Tonight, after more than a week out of my kitchen, I chopped up an onion and cooked it in olive oil, then stirred in ground cumin and a few spoons of prepared red curry paste, cooking and stirring the paste gently to release the fragrance. Then I poured in chicken stock, a can of tomatoes and their juice, crumbling brown sugar and some salt. After a brief simmer, a 15-minute window in which I had just enough time to straighten up the apartment, admire a new pair of shoes and read my mail, the soup was ready. I blitzed it into smoothness with an immersion blender, and brightened it up with a good squeeze of lime juice. My apartment smelled incredible.

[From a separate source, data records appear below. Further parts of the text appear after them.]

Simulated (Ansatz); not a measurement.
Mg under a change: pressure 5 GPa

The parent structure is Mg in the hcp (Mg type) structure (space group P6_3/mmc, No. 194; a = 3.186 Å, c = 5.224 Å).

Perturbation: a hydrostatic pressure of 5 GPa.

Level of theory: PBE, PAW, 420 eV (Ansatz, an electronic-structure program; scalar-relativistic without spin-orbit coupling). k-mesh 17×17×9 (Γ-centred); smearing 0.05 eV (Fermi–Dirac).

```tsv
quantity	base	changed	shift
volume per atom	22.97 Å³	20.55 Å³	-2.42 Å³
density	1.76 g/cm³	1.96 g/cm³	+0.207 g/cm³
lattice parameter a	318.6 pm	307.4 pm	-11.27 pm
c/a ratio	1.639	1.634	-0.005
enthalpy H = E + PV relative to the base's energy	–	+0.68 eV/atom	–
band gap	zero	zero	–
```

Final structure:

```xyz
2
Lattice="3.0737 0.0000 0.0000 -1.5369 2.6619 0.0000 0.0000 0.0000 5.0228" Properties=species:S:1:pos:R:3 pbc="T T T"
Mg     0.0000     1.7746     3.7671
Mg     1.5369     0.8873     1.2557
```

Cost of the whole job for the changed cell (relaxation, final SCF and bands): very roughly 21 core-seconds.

Would you understand what I meant if I said this soup tasted like the brightest summer day, simultaneously, impossibly full of languor and excitement? The flavors are strong and bright and layered, despite the humble ingredients, and the fact that you can make the whole thing within half an hour of walking in the door only makes this taste better. The original recipe has you add a cup of water to the brew, but I left it out and the soup was perfect: just hot and spicy enough and not too thick. I find traditional tomato soups, slick with cream, leave much to be desired. This one is my new gold standard: practically shimmering with life.

Thai-Spiced Tomato Soup

Serves 4

1 onion, chopped
3
tablespoons vegetable oil
2
tablespoons Thai Kitchen red curry paste
1/4
teaspoon ground cumin
2
(14-oz) cans reduced-sodium chicken broth
1
(28-oz) can crushed tomatoes
1
tablespoon packed brown sugar
1/4 teaspoon salt
Juice of 1/2 lime
A handful of cilantro leaves (optional)

1. Cook onion in oil in a 4- to 5-quart heavy pot over medium heat, stirring occasionally, until softened, about 6 minutes. Add curry paste and cumin and cook, stirring, 2 minutes.

2. Add broth, tomatoes, brown sugar, and salt and simmer 15 minutes.

3. Purée soup in batches in a blender (use caution when blending hot liquids). Return soup to pot and reheat. You can also leave the soup in the pot and purée using an immersion blender. Stir in the lime juice and serve, garnishing with cilantro, if using.